Writing on his Twitter page on Wednesday, Kwankwaso had said his government followed the same process which his counterpart in Gombe State, Alhaji Ibrahim Dankwambo, adopted in appointing the Emir of Gombe.
The governor said it was a known fact that the Jonathan’s administration had enough security challenges which it should focus its attention on.
The minister said, “After the recent denial of freedom of choice for the people of Kano by imposing local government chairmen and councillors on them, he then took on the late Kano monarch shortly before his demise.
“Governor Kwankwaso, as is well known to the public, then went on a highly politicised selection process, turning the ascension to the throne of Kano into a partisan political enterprise during which prominent All Progressives Congress leaders and some governors moved to Kano reportedly to influence the outcome.
“The result is the outpouring of anger and protests in the ancient city of Kano with the unfortunate breakdown of law and order.
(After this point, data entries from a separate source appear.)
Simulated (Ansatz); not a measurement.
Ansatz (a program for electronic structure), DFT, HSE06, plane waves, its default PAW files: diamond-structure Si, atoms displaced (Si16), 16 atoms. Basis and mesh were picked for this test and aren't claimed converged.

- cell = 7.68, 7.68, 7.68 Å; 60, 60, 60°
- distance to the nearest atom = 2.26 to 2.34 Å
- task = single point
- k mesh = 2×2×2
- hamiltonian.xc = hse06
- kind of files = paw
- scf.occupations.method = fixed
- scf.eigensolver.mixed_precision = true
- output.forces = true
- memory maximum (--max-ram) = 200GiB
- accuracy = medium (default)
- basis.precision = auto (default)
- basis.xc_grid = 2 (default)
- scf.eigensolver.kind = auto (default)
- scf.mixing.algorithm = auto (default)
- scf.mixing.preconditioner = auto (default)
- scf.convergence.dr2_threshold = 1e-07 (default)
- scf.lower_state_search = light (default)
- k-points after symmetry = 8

“Governor Kwankwaso is therefore singularly responsible for the violence in his state. The selection of successors to other traditional institutions in other parts of the North in recent years has not witnessed the kind of public anger and protests and violence that greeted the exercise conducted by Kwankwaso at the Government House in Kano.”
He added, “The police authorities in the light of the violent opposition to the highly political selection process for the new Emir of Kano only helped to restore law and order and to protect the historic palace of the throne of Kano from being razed or destroyed by aggrieved people of Kano.
“To turn round to blame President Jonathan or the Federal Government for the crisis is the height of delusion and irresponsibility on the part of Kwankwaso. He is the architect of the crisis and violence and if he has a conscience, he should examine his role in this unfortunate and needless crisis into which he has plunged the ancient city of Kano and its respected traditional institution in recent weeks.